2. Crumble the yeast in a big bowl and add the milk-butter mixture, mix well until the yeast has "disappeared".
3. Add sugar, salt and one egg mixing well. Add flour little by little mixing all the time. It's the best option to use a kneading machine with a kneading hook, it makes it a lot easier. You can also knead with your hands. Knead until the dough is "bouncy" and doesn't get stuck to the sides of the bowl anymore. But it's good not to make it too thick, so leave it a bit soft if possible.
4. Let the dough rise for half an hour so it doubles. When it has doubled, knead the air bubbles away.
The dough. Quite lovely indeed.
5. Make small buns from the dough, knead them well into round balls with an even surface. Let them rise on a baking sheet for half an hour.
6. Meanwhile prepare the filling. Wash the lemon well, grate the peel away and then press the juice out from the lemon. Mix all the ingredients of the filling together.
7. Warm the oven into 225°C degrees. Mix one egg with salt for the buttering. Press a dimple to the small buns using the bottom of a drinking glass.
8. Butter the buns and then fill the dimple with the quarkmixture. Bake the quark pies in the oven for about 10 minutes. Let them cool down and enjoy fresh...mmm lovely.
Friday, 30 March 2012
Today my mission is to bake my all time favourite bread, the Indian Naan bread. I'm going to take it to our church's youth evening, where we usually serve some food. My friend is cooking Dhal from lentils, so it will be a perfect companion for the bread :)It's lovely to share food as well, as we share our thoughts and our lives. Fun & Food - two basic things indeed.
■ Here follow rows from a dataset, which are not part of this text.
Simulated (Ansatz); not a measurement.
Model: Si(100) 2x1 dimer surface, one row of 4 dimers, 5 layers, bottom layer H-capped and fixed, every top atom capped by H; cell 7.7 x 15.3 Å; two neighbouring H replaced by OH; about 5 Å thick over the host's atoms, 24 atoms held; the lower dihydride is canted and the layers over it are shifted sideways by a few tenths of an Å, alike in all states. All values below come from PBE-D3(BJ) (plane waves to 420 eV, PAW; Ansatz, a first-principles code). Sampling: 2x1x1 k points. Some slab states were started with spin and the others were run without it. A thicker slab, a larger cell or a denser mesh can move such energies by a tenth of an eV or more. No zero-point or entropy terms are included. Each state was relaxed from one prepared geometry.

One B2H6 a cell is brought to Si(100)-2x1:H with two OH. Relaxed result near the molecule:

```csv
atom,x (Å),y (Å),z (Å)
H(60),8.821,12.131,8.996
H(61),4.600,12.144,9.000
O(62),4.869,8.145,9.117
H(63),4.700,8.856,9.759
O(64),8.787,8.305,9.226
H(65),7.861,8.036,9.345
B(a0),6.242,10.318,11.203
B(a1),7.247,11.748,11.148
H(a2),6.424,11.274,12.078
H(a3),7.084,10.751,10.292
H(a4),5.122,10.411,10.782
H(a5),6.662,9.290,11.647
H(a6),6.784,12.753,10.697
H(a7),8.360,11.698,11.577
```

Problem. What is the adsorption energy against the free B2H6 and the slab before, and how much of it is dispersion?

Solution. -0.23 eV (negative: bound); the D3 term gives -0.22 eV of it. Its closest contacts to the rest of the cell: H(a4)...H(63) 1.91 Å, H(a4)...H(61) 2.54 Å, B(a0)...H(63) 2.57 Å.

This recipe is very simple and always succesful. It is essential to use good ingredients and to enjoy the baking process...and to eat them fresh! They are best on the very day of baking. And you have to be careful not to burn them in the oven, they get ready quite quickly. They are wonderfully soft from the inside, a bit moist which is ideal. I altered the original recipe a bit, changing the buttering after oven into oiling, to have a better fat consistency - and I also love the taste of olive oil. But if you prefer some salty butter, of course feel free to use it.
This recipe makes about 6-8, depends how big you make them. I dealed the dough into 8 pieces, and the breads are still quite big for one person. Double the recipe if you're planning to share the bread with a lot of friends :)When you serve them, I suggest some sauce (for example indian style cucumber-yogurt sauce or any nut spread)
2 dl natural yogurt (I use either thick greek or turkish yogurt and organic if possible)
2 dl water
1 tsp himalaya salt
9 dl wheat flour, or half of it wholewheat to have some fibre, gives some more flavor and makes it more filling
2 tsp baking powder
2 tbsp olive oil
For the buttering:
0,5 dl olive oil (or same amount melted butter)
1 tsp paprika
some cummin powder, garam masala, kurkuma or ginger powder - use your favourites!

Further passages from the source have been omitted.